Three "Untitled" paintings from the 1950s
While McLaughlin himself freely acknowledged the influence of such Minimalist artists as Piet Mondrian and Kazimir Malevich, it is the art of Japan that had the most profound impact on his vision. From his childhood spent in the Asian art galleries of the Museum of Fine Arts, Boston, and his later travels throughout Japan and China, McLaughlin absorbed the Zen principals of the void, or "ma", the negative space where one's consciousness can expand.
His sharp geometric designs are not intended to represent any type of object or experience, rather they are meant to suggest complete abstraction and with that, the possibility of deep contemplation.
Upper: "#22-1959", 1959
Lower: "Untitled", 1966
The precise and perfect lines permit the viewer to become immersed in the negative space and ideally develop a more complete connection with nature. McLaughlin endeavored to push the concept of abstraction to its outer limit, ultimately employing solely the shape of a rectangle as the preferred form and black as the simplest and most powerful color. By the 1970s McLaughlin's paintings had been simplified to the extreme as he pursued his quest to achieve the void.
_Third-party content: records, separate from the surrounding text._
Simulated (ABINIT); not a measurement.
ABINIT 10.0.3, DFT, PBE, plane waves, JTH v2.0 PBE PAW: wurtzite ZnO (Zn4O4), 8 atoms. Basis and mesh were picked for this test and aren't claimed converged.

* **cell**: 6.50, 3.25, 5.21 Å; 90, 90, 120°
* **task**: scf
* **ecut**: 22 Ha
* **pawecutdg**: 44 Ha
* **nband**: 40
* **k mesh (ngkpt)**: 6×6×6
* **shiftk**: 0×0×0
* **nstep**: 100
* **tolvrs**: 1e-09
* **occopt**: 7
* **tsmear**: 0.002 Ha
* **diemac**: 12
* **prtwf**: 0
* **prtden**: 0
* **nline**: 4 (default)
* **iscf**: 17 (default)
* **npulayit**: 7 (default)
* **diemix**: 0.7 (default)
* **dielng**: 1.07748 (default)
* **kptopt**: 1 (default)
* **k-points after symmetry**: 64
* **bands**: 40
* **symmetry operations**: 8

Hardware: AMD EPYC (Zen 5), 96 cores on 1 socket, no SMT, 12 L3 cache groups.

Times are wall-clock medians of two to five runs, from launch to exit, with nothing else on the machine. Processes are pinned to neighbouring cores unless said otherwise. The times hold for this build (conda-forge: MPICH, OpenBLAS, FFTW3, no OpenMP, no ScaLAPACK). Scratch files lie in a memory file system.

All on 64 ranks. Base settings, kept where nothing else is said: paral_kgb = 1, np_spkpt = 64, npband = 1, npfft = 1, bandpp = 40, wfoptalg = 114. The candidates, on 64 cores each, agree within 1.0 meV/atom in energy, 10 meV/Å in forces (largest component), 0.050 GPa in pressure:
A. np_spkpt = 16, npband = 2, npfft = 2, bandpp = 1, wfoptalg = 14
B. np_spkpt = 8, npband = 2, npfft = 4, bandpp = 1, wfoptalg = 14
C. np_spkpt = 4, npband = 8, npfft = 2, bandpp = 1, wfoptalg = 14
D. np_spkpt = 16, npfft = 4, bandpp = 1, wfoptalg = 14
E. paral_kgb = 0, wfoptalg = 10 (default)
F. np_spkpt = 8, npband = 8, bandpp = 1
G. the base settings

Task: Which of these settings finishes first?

John McLaughlin's obsession with abstraction earned him quite a few accolades during his lifetime and has elevated him to almost cult status among followers of California art. His work had an immeasurable influence on later 20th century movements such as Light and Space (think James Turrell) and Pop Art (think Ed Ruscha) and continues to inspire to this day. "Total Abstraction" is on view at LACMA until April 16th.
Leaving the museum during a break in the rain, I passed the site-specific installation by another noted California artist Chris Burden (1946-2015) that has become a landmark for visitors to downtown Los Angeles. "Urban Light", 2008, features two hundred and two restored cast-iron antique lamp posts arranged in a grid that is almost irresistible to anyone with a camera - myself included!